Am I right on this proportion

The question is:

The weights of trout in a certain river follow a normal distribution with mean 3 pounds and standard deviation 0.8 pounds. What proportion of trout weigh between 3.2 pounds and 4.8 pounds?

Answers are:

.3891

.9972

.9452

.5865

I think it's either .9972 or .9452 but can't be sure

Re: Am I right on this proportion

If a random variable $\displaystyle X$ has a normal distribution with mean $\displaystyle \mu$ and standard deviation $\displaystyle \sigma$, then the cumulative distribution function (CDF) $\displaystyle F_X(z)=\Phi\left(\frac{z-\mu}{\sigma}\right)$ where $\displaystyle \Phi$ is the CDF of the standard normal distribution (with mean 0 and standard deviation 1) (Wikipedia). You need to find $\displaystyle F_X(4.8)-F_X(3.2)$. The function $\displaystyle \Phi(z)$ can be computed, for example, by Excel function NORMSDIST. There is also a function NORMDIST to compute the CDF of an arbitrary normal distribution.

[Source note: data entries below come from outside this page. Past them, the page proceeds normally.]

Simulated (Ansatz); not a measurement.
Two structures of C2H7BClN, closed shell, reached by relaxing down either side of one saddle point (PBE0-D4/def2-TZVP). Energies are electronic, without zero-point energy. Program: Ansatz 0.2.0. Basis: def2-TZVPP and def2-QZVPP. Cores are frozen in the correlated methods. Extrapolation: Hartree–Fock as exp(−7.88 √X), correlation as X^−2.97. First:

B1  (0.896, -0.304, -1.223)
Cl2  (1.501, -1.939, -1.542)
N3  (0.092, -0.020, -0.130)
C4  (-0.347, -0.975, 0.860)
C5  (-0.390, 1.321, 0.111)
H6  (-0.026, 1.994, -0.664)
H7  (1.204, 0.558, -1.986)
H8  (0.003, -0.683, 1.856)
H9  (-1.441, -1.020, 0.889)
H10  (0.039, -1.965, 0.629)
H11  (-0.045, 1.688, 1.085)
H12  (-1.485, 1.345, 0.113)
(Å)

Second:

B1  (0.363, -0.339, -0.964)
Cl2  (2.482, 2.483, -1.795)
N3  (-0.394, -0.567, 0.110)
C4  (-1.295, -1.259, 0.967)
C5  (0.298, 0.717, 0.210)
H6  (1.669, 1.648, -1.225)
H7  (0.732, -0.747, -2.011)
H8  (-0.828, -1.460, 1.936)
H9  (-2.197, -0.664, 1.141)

Re: Am I right on this proportion

Quote:

Originally Posted by

**jay25** The question is:

The weights of trout in a certain river follow a normal distribution with mean 3 pounds and standard deviation 0.8 pounds. What proportion of trout weigh between 3.2 pounds and 4.8 pounds?

Answers are:

.3891

.9972

.9452

.5865

I think it's either .9972 or .9452 but can't be sure

It's the first answer.

Intuitively, if the mean is 3 and your range of values is above that,

the probability of trout being in that weight range must be less than half.

You need to work it out using the Z-tables of the Normal Distribution,

first by converting to Z using

$\displaystyle Z=\frac{x-\mu}{\sigma}$

So the solution is

$\displaystyle P\left(Z\le \frac{4.8-3}{0.8}\right)-P\left(Z\le \frac{3.2-3}{0.8}\right)$